Epic Games, the company behind the widely played game Fortnite, uses another court filing to get back at Apple. Epic continues to maintain its focus on antitrust laws and claims that Apple’s practices are anti-competitive.
Antitrust cases are gaining power since the Trump Justice Department filed its antitrust lawsuit against Google. This provides Epic a more relaxed approach to reason its argument.
In the filing, Epic lawyers agreed that the company breached its contract with Apple and added that it was only done because Apple’s laws were illegal.
The lawyers wrote, “When Epic took steps to allow consumers on iOS devices to make those payments directly, it breached some of the contractual restrictions that Apple imposes on iOS developers. Epic did so because those contractual restrictions are unlawful. Epic chose to take a stand against Apple’s monopoly to illustrate that competition could exist on iOS and that consumers would welcome and benefit from it. Epic did so without advance notice to Apple because Apple would otherwise have used its monopoly control to prevent that competition from happening.”
According to Epic, Apple’s contractual restrictions limit users and developers. Epic created an in-app purchasing option to avoid App Store’s 30 percent fee and gave users a more direct option. Epic’s lawyers added that Apple uses its tools like the App Store to maintain its monopoly. “Apple has no right to the fruits of Epic’s Labor,” Epic added. Apple is yet to respond to this recent filing from Epic.

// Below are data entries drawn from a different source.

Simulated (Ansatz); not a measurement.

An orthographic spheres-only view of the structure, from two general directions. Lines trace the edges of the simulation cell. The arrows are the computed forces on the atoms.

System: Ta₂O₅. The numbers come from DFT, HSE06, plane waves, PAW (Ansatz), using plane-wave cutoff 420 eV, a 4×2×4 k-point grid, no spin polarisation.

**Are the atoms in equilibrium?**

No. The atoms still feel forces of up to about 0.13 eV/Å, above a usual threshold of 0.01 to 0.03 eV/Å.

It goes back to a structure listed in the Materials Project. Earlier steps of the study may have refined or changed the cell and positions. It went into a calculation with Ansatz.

What’s the ‘Epic Games vs. Apple’ Feud?
Back in August, Epic introduced a new payment method for its Fortnite app, which allowed users to directly purchase from Epic without paying the 30 percent Apple’s App Store commission. Epic pursued the same approach for the Android version, resulting in both tech giants removing Fortnite from their respective app stores.
Epic responded by filing a lawsuit against Apple, claiming it was violating antitrust law. Epic also informed that Apple threatened to put an end to its developer account that the company uses to support the Unreal Engine platform. Earlier this month, a US district judge passed an order that kept Fortnite off from App Store but did not allow Apple to retaliate against Unreal Engine.